The World Trade Organization is giving some environmentalists a reason to say “I told you so.”
On Wednesday, the WTO, the international body that enforces trade law, said that India’s solar power subsidy violated trade rules. The program -- which has helped India’s solar industry get off the ground and become one of the fastest growing in the world -- required new projects be built with parts made in India. Despite India’s argument that the local product requirement was crucial to India's meeting its commitment under the Paris Climate Agreement, the WTO ruled that requirement unfairly discriminated against U.S. solar manufacturers.
This is exactly the kind of decision that has many environmentalists worried about the Trans-Pacific Partnership, the sweeping and controversial trade agreement President Barack Obama signed in February. The agreement has not yet been approved by Congress. Dozens of environmental organizations expressed deep concerns about the TPP.

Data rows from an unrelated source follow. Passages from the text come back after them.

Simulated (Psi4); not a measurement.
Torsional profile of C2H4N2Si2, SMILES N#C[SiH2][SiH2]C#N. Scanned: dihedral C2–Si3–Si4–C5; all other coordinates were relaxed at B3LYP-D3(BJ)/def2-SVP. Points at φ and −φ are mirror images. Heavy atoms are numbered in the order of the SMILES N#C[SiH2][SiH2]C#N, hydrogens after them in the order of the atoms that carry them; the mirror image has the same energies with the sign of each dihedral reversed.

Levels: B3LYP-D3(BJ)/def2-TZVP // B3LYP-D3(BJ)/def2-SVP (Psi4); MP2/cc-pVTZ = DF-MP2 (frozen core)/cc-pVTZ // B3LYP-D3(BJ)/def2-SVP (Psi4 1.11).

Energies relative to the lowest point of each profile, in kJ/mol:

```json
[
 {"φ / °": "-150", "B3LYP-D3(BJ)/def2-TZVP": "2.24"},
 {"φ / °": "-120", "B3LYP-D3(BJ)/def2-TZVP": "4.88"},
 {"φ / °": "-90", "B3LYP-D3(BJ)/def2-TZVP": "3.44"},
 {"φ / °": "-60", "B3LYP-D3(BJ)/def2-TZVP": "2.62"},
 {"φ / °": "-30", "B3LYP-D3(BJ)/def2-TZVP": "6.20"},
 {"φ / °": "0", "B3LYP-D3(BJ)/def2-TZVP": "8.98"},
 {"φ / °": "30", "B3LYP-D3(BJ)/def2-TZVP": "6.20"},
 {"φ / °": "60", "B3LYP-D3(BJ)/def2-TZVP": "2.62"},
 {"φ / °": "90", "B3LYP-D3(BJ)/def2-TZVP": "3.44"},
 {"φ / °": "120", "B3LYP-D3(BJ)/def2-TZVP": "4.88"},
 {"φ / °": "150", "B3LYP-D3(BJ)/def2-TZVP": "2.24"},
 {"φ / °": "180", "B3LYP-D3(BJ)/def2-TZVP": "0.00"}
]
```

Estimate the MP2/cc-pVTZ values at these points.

Friends of the Earth called the decision "an outrage" in a release. The group said that India “reasonably provided some preferences for local producers of solar energy in order to convert from a carbon economy to a green economy."
The Sierra Club called the decision a “step in the wrong direction” and said it could easily apply to U.S. subsidies for renewable energy: "Almost half of U.S. states have programs that, like India’s, offer incentives for renewable energy production that creates local, green jobs. The U.S. should drop this case to avoid undermining climate protections abroad and at home.”
The American appeal to the WTO only covered a small part of India's solar policy, said U.S. Trade Representative Press Secretary Andrew Bates. "The single measure that the Obama Administration took issue with required the use of more expensive and less efficient solar equipment -- thereby raising the cost of generating clean energy across India," Bates said. In its submission to the WTO, the USTR's office cited an Indian solar industry group estimate that the domestic requirement increased prices by 15 to 16 percent.
President Obama, Bates noted, has supported India's solar policy since it was launched in 2010. Obama's language at the time included a caveat alluding to disagreement about the made-in-India requirements.
The WTO decision won’t have a major impact on India’s ability to meet its climate goals, said Anjali Jaiswal, director of the The Natural Resources Defense Council India Initiative. Yes, the Indian solar industry will now be undercut by a huge volume of cheaper solar products made in China and the U.S., she told HuffPost, but India was always going to import large amounts of solar hardware to meet its goals because of limited supply domestically. “When you look at, overall, the domestic content requirement, it affects about 10 percent of India’s [solar] industry,” Jaiswal noted.
Jaiswal agreed that the trade rule dispute seemed like a throwback: “Some of the arguments are Reagan-era arguments that we see. And those are largely business interests protecting their business interests.”
Now, she said, self-interest is being deployed to meet India’s solar goals.
UPDATE: This piece has been updated with comment from the U.S. Trade Representative.